Well, the good news is that we got to stay in the dorms at the Coast Guard Academy last night, and today I rode into Rhode Island.
The interesting news is that I evidently have the Stephen King version of Google Maps. The Google lady directed me to a bike trail that is actually a creek bed.
Oh, it starts out sort of looking like a bike trail. And there is a quaint custom we've discovered in the North Eastern states - street signs are an unnecessary luxury reserved for tourist areas.
So. Google Lady says to take something called "New London Turnpike" - and I think, "well, that sounds fancy." I had come to a fork in the road with a dirt path between the two road options. No signs anywhere and she says "Continue on New London Turnpike."
I tried each of the roads and each time she said "Make a u-turn and continue on New London Turnpike." So I went down what I thought must be a bike trail.
The path was in the middle of a dense forest and seemed flat at first. Pretty soon I came to a wide boggy spot. It was too wide to ride around. I thought, "well, if it doesn't get any worse than this...."
After carrying the bike around two more black, stinky ponds in the road, I was committed. Or maybe I should have gotten committed.
The trail became a dry creek bed featuring deep sand in the center and large rocks on the edges. I thought about turning back and remembered the black ponds I'd have to get around.
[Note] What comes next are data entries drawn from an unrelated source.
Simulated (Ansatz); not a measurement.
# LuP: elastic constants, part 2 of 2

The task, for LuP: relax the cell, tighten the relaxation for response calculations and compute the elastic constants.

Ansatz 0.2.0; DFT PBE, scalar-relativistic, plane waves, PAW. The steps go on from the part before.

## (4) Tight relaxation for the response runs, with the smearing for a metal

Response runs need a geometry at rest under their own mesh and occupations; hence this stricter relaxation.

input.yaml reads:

And- huge mosquitos were buzzing in my face. There were biting flies and these weird moths kept landing on me. But I had slathered on the insect repellant.
So I carried and pushed the bike over the impassable terrain.
Then it started to get steep. I listened for banjo music and tried to get Google lady to tell me how much farther to a road. It showed a crossing at a quarter mile. Ok I can do anything for a quarter of a mile.
So I sweated on as the dry creek bed became an active creek. The "road " Google showed I was coming to turned out to be another path crossing the creek. Like a deer path. There weren't any bike tire marks anywhere. The map showed I had to push on for two more miles. Uh, ok I can do anything for TWO miles.
The only sounds I could hear were furtive rustlings in the bushes. And, of course the mosquitos buzzing in my face. Each time I came to a flatter spot I tried to ride to move faster. I slipped and felt the front sprocket hit the back of my leg. I noticed my sock felt wet. But I didn't stop. I wanted photos, but was afraid I was about to happen upon Clem and Homer's secret spot. I kept moving.
I started thinking about how to escape toothless hillbillies. I had a swiss army knife. Go for the groin. I was reviewing Sandra Bullock's self defense advice from Miss Congeniality. I was not going to wake up in the morning chained to a rusty still in the woods.
And I came out on a paved path! I pulled the bike over the last berm and saw stenciled signs at the opening to the forest that said "Enter at own risk".
I jumped on and started riding, feeling relieved, as a mangy old dog came racing out of nowhere. It snarled and barked and jumped on me while I yelled for it to go home. It seemed like it was right at home alright.
Growling and scrabbling, it actually bit my shoe! I poured it on and noticed I was going 20 mph! I didn't stop till I came to a marked street about a mile farther.
Peter miraculously navigated his way to my uncharted position in "Butcher Holler" and tended to my bleeding leg and hugged me. And gave me a cookie.
I set off again to get the last 20 miles to Providence, RI before dark. Just as Peter drove away, it started sprinkling and I got a flat tire.
So I quit for the day.
And that's the most drama for the entire trip.